Showing posts with label gravel apron. Show all posts
Showing posts with label gravel apron. Show all posts

Saturday, June 30, 2018

These Rocks Speak Dust

This is what 1000 pounds  or $130 worth of gravel looks like after I made a path to the road. The planned task is not complete but a spare $130 it will bring it closer to finishing.

Wore a breathing mask when I poured this last 360 lbs. Hosed the rocks to keep the dust down. Still inhaled some gravel dust, but less than before, and this time was further educated when I saw the coating of gravel dust over the car. The whole car, back to front, a thin even coating. I understood the nature of this dust now. These rocks speak dust. And feeling gritty all over meant I should shower it off right away and wash the clothes.

This project hallowed this June that slipped away so quickly, and will recall this hallowed month whenever I look at it.

Sunday, June 24, 2018

360 Pounds Later, With No Lipstick

I forgot when buying 12 more 30-pound bags of Viagra stone this morning -- loading them onto the orange Home Depot cart myself -- that I'd woken with the dryest throat and realized only then I had, yesterday, while restoring the Divine gravel apron, inhaled invisible gravel dust, and only after I'd lifted, dumped and combed 12 more bags of the apron-to be did I recall that I ought to be wearing a breathing mask.

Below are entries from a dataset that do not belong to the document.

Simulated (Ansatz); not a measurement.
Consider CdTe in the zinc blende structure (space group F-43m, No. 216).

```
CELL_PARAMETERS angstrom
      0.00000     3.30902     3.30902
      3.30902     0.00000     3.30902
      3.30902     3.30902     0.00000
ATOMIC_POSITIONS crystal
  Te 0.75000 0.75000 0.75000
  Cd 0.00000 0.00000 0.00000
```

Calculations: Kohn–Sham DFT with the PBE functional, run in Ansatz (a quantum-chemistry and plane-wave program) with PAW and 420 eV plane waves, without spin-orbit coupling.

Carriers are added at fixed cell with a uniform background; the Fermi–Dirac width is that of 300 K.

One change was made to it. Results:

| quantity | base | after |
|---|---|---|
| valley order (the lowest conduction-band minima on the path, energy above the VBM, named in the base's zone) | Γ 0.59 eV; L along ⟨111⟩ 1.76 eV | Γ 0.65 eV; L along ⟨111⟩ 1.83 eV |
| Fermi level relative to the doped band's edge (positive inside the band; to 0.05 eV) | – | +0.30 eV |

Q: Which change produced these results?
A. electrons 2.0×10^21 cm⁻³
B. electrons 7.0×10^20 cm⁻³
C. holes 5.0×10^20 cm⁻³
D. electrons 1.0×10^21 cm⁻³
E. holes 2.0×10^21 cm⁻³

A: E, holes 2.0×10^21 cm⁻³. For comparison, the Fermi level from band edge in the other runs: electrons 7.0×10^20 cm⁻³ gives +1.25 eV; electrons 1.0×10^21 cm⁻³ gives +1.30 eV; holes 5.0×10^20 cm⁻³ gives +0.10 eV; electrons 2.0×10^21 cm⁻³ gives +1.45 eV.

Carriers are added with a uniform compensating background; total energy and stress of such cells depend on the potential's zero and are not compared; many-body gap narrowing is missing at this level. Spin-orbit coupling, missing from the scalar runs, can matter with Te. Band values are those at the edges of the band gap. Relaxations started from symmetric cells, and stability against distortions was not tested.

Yet I had fun sailing out early this morning until I realized I forgot lipstick. When no men offered to help me load and push the cart, in itself hefty, with 360 pounds of stone on it, I remembered that without lipstick and with short hair, wearing shorts and tee (but the tee was bright pink!) I am, in the eyes of the people out here, probably a man-hating feminist bulldagger who'd sneer at their offer of help. Well, f---, then I'd do it alone, and I pushed it as far as the checkout. I asked there for help loading the car and a teenager materialized,and said "Ma'am"; he filled the Honda's trunk and I stuck a wad of cash into his Home Depot apron pocket.

Was it the lack of lipstick or -- and I so regret this, want to weep -- that on my way in, in the parking lot a woman much older than I was slowly pushing a shopping cart holding among other things a huge bag of potting soil, but I did not stop and say "Can I help you get that into your car? I know I would need help." Now I'm crying. How wrong of me. Karma.

Wearing my neoprene lower-back belt, I bravely unloaded at home and made visible progress, but now, coughing and hawking and with pounding in my head, decided this was plenty for today, and thunder and changing winds made decision final. Here's a photo. Note how far I've come and how far I have yet to go to restore the apron.

Saturday, June 23, 2018

I Travel for Gravel

Before
240 pounds later
The gravel apron in front of the Divine Cabin over the years has been scraped and washed away and grass grows there now hiding ticks and chiggers that bite me, and for four years we have asked the landlord for fresh gravel, because the road needs some too, but it never came. In despair I phoned the gravel mine and they'd deliver a cubic yard for $215, $75 of that delivery charge, and dump-truck the gravel in a pile as tall as I and I'd have to hire someone with a spreader or spend years spreading it shovelful by shovelful, alone.

So every summer more bugs bit me and I didn't even have to go into the woods but simply step outside. Mowing helped, but now I haven't a mower and have asked the landlord to supply one as the lease requires. They don't want to. Phoning mowing professionals got me estimates I felt ashamed I could not pay.

It occurred to me, in my misery, to buy and spread my own gravel and choke off the grass, solving at once the chigger and the mowing and the apron problem, and went to Home Depot, a 30-mile round trip, because they would load my car for me, and bought 8 bags of 30 lbs. each for a total of $31. I thought it was named "Viagra stone" (a dirty mind is a perennial resource). Said nothing of this to the teenager dragging the 240-lb. cart out to my car and loading it, as I could not. As an employee he may not take a tip. But I said, "You're not taking it; I'm giving it," and dropped money in his apron pocket.
Doesn't it look like Viagra stone?

With my own labor I could buy five more such loads before hitting $215. Hefting each bag I dropped them at strategic intervals on the apron, slit the bags, dumped and raked a while and was pleased as heck with my result but there was much more apron to cover.

Now I had big plans. About to return to Home Depot to reload I thought to try the nearby Walmart. An elderly employee said to go to the checkout if I wanted their bags of gravel, but the garden area checkout, at 8 p.m., was closed, and the young employee said he did not work in this section and could not cashier, so I just went home.

I thought it would amuse me to shop at every gravel-selling retail around here and score them on how well I was served. My work on the apron is satisfying as a long-lasting solution to a frustrating, expensive problem.